December 30, 2010

Recruiting philosophy pays dividends

MADISON - Having been around the program for four seasons, junior safety Aaron Henry sees a developing trend. And it's one that has set up the Wisconsin football team for success in 2010, and one that has similar potential down the road.

"I think Wisconsin does a tremendous job in recruiting quality guys," Henry said. "They just don't want the athlete. They want guys who can solidify the program with themselves. Most of the time when they go into the homes - yes, they are top-notch athletes - but if you're a top-notch athlete and a horrible academic or you're horrible off the field and you stay in trouble, Wisconsin is probably not the best place for you.

"A lot of times coaches do give those guy's a chance."

By giving guys like J.J. Watt (a transfer out of Central Michigan), Ricky Wagner (a walk-on tight end turned offensive lineman) and Scott Tolzien (an unheralded quarterback recruit) an opportunity, UW capitalized on a number of veteran leaders that helped the Badgers back into the Rose Bowl, a place the program hadn't been since the 1999 season.

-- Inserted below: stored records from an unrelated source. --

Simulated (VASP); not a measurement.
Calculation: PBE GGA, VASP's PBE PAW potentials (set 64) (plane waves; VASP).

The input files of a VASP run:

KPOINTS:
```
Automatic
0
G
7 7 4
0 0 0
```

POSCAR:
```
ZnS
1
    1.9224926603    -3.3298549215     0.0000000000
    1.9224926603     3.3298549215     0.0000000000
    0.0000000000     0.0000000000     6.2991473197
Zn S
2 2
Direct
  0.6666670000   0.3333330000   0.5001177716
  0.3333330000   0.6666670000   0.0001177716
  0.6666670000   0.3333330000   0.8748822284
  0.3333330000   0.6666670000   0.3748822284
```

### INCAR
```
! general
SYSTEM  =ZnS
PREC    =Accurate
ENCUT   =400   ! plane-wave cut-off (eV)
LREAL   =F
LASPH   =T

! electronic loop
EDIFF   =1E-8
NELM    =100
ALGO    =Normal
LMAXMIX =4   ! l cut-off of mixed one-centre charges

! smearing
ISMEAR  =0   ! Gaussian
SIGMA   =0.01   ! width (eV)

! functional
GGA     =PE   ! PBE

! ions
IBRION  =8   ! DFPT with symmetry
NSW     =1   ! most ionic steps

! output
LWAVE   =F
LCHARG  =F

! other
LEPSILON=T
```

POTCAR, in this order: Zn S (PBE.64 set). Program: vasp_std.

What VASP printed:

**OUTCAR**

Out of high school none of those players were top-notch recruits. Guys like Chris Borland or James White, UW's back-to-back Big Ten freshmen of the year, weren't necessarily lauded from some of the big name programs.

In a general sense, they are the prototypical Wisconsin players. Bret Bielema and his staff just needed them to sign on and buy into the UW program.

As the Badgers move into their bowl game against TCU, and subsequent spring practice following it, those are the types of players that can become leaders as their careers continue to unfold.

"They're learning from a great group of seniors," junior defensive end J.J. Watt said. "Our seniors have done a great job of leading our team so the younger guys understand what it's like to lead a football team and what it takes. There are a lot of guys that are working extremely hard in the weight room and extremely hard down there on the scout team who are going to come through here.

"They're going to be very successful and they're going to be a great team."

Though some of the younger players on the squad have had instant success (i.e. James White), the foundation for that success isn't built on what happens during a particular game on a random Saturday.

It's something the coaching staff instills while on the recruiting trail. It's something that generates momentum all the way from a living room meeting during the recruiting process and lasts throughout a players' individual career.

Bad apples, or guys that aren't necessarily deemed as fits during official visits, just might not be worth the risk.

"Most of the guys that come here the coaches have already gotten into their houses and talked to their parents and got a feel for them," senior Culmer St. Jean said. "They're really cool and easy going. All of the guys, especially the guys I've seen this year, that they've been recruiting embrace the moment. They take it all in because that's a life decision.

"You're committing four to five years of your life to one place. At the end, you get rewarded with a degree and an opportunity to play in the Big Ten."

There's an old axiom that examines how you need not be the biggest, fastest or strongest athlete on a field to have success. Instead, you need to be smart, well rounded and hard working. That's all it takes.

The hare doesn't always beat the tortoise. And that's a recipe the Badgers have followed during Barry Alvarez's tenure as head coach and continued throughout Bielema's first five years in the program.

"The longer I've been around I think that really is a key," senior quarterback Scott Tolzien said. "There is something to be said about the strides you can make within five years if you've got a worker versus someone that has natural talent but doesn't want to work.

"In five years you see one pass up the others and it's a big thing."